8 Elementary, Dear Data (TNG Season 2, Episode 3)
Data and Geordi solve a Sherlock Holmes mystery.
In one of Star Trek’s best holodeck episodes, Geordi invites his best friend Data to solve a Sherlock Holmes mystery. However, when Geordi asks the Enterprise computer to create an adversary capable of defeating Data, Holmes’ villain James Moriarty (Daniel Davis) becomes self-aware. After being introduced to Arthur Conan Doyle’s detective in TNG season 1, Data fully embraces playing Holmes, and everyone looks to be having fun in their period-accurate costumes. Not only is “Elementary, Dear Data” an incredibly fun episode, but it also plays with some interesting sci-fi concepts about what it means to be human.
Professor Moriarty returns in the TNG season 7 episode “Ship in a Bottle,” and makes an even more surprising appearance in Star Trek: Picard season 3, episode 6, “The Bounty.”

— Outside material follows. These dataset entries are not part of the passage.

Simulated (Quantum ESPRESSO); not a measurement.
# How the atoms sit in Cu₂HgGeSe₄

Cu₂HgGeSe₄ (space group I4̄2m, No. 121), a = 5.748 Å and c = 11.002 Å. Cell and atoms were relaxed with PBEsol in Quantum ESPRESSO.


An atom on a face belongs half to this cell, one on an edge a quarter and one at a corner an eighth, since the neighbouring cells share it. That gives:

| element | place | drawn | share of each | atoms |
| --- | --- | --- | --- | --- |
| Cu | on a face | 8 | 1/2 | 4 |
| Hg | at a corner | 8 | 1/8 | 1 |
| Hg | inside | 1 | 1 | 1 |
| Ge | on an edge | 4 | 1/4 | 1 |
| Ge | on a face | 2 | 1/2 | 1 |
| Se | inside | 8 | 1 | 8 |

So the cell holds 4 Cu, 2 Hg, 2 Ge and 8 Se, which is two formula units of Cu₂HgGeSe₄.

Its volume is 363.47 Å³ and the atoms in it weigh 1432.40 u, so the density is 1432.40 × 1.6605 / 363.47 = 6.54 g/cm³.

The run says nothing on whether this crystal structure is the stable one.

7 Q Who (TNG Season 2, Episode 16)
Q introduces Starfleet to the Borg.
After being introduced in TNG’s premiere episode, the omnipotent being known as Q (John de Lancie) returns to visit his favorite captain in “Q Who.” Soon after his arrival, Q throws the Enterprise across the galaxy, introducing them to the now infamous Borg. TNG episodes that involve Q are always fun, as John de Lancie and Patrick Stewart play off of one another well. The introduction of the Borg is an incredibly important development for both TNG and Star Trek as a franchise. As an episode, “Q Who” may be somewhat more satisfying for those who have seen Q’s previous interactions with the Enterprise crew, but it makes for a tense and entertaining hour of television either way.
6 Darmok (TNG Season 5, Episode 2)
Picard gets stranded with an alien he can’t understand.
“Darmok” focuses mostly on Captain Picard, as he finds himself trapped on a planet with an alien captain, named Dathon (Paul Winfield), he cannot communicate with. As the two captains begin working together, they slowly begin to understand one another. “Darmok” doesn’t have any massive space battles or explosions, but it celebrates the very Star Trek values of patience and finding common ground. There is no technobabble solution to Picard’s predicament; he simply has to learn how to communicate and work with Dathon. Picard’s actions and Patrick Stewart’s performance make Darmok not only an enjoyable watch, but also an exemplary Star Trek episode.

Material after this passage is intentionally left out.